A Canadian company is holding the steel needed to build the new World Trade Center’s antenna “hostage” for millions of dollars – jeopardizing the completion date for the tower and at least 100 iron-worker jobs, court papers charge.
The building reached 104 stories in August, but is expected to reach 1,776 feet when the antenna is done.
“When it is complete, the building known as 1 World Trade Center will be the tallest building in the Western Hemisphere and a symbol of the recovery of New York City, New York state and the United States from the terrorist attacks of 9/11,” the Manhattan Supreme Court suit says.
But, the Port Authority’s WTC Tower 1 LLC says in court papers that it can’t happen unless ADF Steel stops trying to shake them down and ships the rest of the metal they desperately need to finish the project.
The “only remaining steel to be erected is the steel comprising the antenna structure for the top of 1 WTC Tower,” the Manhattan Supreme Court suit says.
The “unique custom pieces of steel,” including the antenna mast, antenna ring steel and roof nodes,” were supposed to begin shipping on Sept. 24, the suit says.

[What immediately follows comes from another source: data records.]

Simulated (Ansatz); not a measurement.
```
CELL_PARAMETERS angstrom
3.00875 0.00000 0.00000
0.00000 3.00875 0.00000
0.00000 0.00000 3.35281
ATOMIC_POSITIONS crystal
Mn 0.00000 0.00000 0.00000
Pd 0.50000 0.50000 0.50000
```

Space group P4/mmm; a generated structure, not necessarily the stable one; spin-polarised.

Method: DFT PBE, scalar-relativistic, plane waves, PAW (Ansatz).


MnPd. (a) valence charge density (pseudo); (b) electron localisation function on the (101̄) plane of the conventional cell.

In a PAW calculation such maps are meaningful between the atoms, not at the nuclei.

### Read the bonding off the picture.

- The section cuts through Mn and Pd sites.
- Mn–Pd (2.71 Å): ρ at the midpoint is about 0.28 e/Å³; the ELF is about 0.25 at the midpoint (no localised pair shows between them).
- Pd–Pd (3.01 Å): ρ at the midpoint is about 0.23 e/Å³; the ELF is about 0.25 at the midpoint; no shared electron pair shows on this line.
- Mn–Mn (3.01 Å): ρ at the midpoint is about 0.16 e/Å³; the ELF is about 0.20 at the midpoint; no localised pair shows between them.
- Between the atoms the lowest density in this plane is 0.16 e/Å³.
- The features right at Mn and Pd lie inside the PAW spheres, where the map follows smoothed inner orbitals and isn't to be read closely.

“ADF refuses to ship this antenna steel unless and until it receives approximately $6 million allegedly owed under another contract for another project as ransom,” the suit says.
The filing on behalf of the site’s owner, the bi-state PA, says time is of the essence.
“The schedule for completion” has “already been comprised,” the suit says – and it could get much worse soon.
If “ADF does not ship certain pieces of the antenna steel” by December, “the St. Lawrence River will freeze and bar transport of the delivery of the steel until the spring,” the filing says.
“As the project is delayed, there is an increasing risk that approximately 100 iron workers will be laid off because they will not have steel to erect, that 1 WTC will miss date-specific deadlines owed to its tenants, and the redevelopment of the World Trade Center site, which has become a symbol for the city and the country, will be unnecessarily delayed for the foreseeable future,” the suit says.
It seeks a court order to force the company, which has its US headquarters in upstate Plattsburgh, to turn over the steel.
The filing does not dispute the Port Authority owes ADF money for other WTC projects, but says ADF’s contract “expressly promised not to withhold delivery of this steel so long as it received progress payments” on the antenna steel, which the PA had been dutifully paying.
A rep for ADF could not be reached. There was no listing for the company in Plattsburgh, and no answer at its parent company’s location in Toronto.
A rep for the PA declined to comment.